Although it is true that “[a] trial judge who succeeds a prior trial judge in a case while the case is still in the trial court may generally reconsider a decision made by the prior judge without violating the law of the case doctrine[,] ... that freedom is not available where ... the prior judge’s decision has been affirmed on appeal.”
But the law of the case doctrine is broader than just those issues decided on appeal: in the context of the
Cleary
Final Settlement Agreement, the law of the ease doctrine is applicable to issues that were fully litigated resulting in a final order which was not timely appealed. In
Dunlap v. Dunlap,
James Dunlap did not appeal the superi- or court’s 1995 ruling that a certain retirement buyout was considered income under a marital separation agreement.
In 2004 Ann Dunlap, James’s former wife, alleged that James failed to satisfy one of the conditions of the separation agreement.

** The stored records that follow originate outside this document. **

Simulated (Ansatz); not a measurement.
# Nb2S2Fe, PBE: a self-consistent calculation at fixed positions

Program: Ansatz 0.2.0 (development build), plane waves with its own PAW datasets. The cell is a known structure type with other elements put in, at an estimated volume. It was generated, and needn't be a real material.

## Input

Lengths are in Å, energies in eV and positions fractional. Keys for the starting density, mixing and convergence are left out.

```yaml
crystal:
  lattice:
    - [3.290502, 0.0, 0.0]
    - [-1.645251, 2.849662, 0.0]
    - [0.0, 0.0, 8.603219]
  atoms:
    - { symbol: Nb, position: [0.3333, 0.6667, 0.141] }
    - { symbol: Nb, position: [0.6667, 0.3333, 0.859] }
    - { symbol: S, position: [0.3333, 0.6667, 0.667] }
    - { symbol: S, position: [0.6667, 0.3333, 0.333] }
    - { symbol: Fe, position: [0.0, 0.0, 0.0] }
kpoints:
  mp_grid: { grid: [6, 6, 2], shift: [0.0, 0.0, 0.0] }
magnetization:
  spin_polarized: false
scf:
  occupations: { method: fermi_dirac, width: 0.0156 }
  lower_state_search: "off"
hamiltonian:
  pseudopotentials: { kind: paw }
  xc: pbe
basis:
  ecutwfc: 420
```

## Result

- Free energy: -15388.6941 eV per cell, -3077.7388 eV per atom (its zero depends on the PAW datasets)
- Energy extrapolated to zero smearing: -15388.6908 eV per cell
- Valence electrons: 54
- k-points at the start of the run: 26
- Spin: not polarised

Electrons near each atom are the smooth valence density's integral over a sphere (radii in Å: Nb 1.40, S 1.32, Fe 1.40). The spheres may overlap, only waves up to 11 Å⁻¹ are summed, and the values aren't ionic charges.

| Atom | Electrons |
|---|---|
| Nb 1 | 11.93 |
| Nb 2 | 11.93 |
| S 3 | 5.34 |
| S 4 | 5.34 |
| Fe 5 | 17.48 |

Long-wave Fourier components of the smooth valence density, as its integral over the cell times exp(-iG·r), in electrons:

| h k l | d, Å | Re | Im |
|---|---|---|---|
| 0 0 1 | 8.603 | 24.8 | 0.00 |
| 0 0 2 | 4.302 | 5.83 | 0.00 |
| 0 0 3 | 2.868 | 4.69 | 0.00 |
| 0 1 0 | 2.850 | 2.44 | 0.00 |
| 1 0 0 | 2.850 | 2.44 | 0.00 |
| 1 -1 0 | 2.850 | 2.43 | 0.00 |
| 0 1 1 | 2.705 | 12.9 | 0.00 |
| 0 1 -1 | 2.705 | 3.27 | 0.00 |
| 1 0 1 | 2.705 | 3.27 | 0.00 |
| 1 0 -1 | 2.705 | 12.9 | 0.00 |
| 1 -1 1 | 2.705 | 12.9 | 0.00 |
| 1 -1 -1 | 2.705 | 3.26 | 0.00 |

James argued that the superior court incorrectly classified his retirement buyout as income, and he therefore did not violate the terms of the agreement.
We rejected James’s argument: although we acknowledged that “James may have had a claim that the superior court erred,” we concluded that “the time to appeal was in 1995.”
We held that “[t]he relief James seeks now is barred by the law of the case,”
and we observed that “[although our doctrine of law of the case generally refers to issues that have previously been reviewed at the
appellate
level, the doctrine is equally applicable to issues that have been fully litigated in the superior court and as to which no timely appeal has been made.”
Thus a final judgment that could have been appealed—but was not—becomes law of the case. And as we stated in
Dunlap,
“issues previously adjudicated can only be reconsidered where there exist ‘exceptional circumstances’ presenting ‘a clear error constituting a manifest injustice.’”
In
Smith v. Cleary
we applied a law of the case analysis to a superi- or court order in
Cleary
litigation.
In 2000 the Department moved to terminate the Final Settlement Agreement pursuant to the APLRA.
The
Cleary
class op
posed the motion arguing that the APLRA was unconstitutional.
Judge Andrews issued a decision declaring the APLRA constitutional, but she determined that the APLRA only “withstands constitutional scrutiny provided that the APLRA only terminates the prospective effect of the
[Cleary
settlement] and not the
[Cleary
settlement] [itself].”
After another hearing in 2001, Judge Andrews issued a decision reaffirming her prior determination that “it would pose a grave constitutional question if the Alaska Legislature was attempting to require the court to terminate a final order and judgment rather than merely terminate the relief available under the consent decree.”
Based on those concerns, Judge Andrews concluded that the APLRA was constitutional only if it left the Final Settlement Agreement intact while restricting the court’s authority to order continuing prospective relief under the Agreement; she thus avoided “the more difficult question of constitutionality ... by construing the APLRA narrowly to terminate only prospective relief due parties under the consent decree but not the consent decree itself.”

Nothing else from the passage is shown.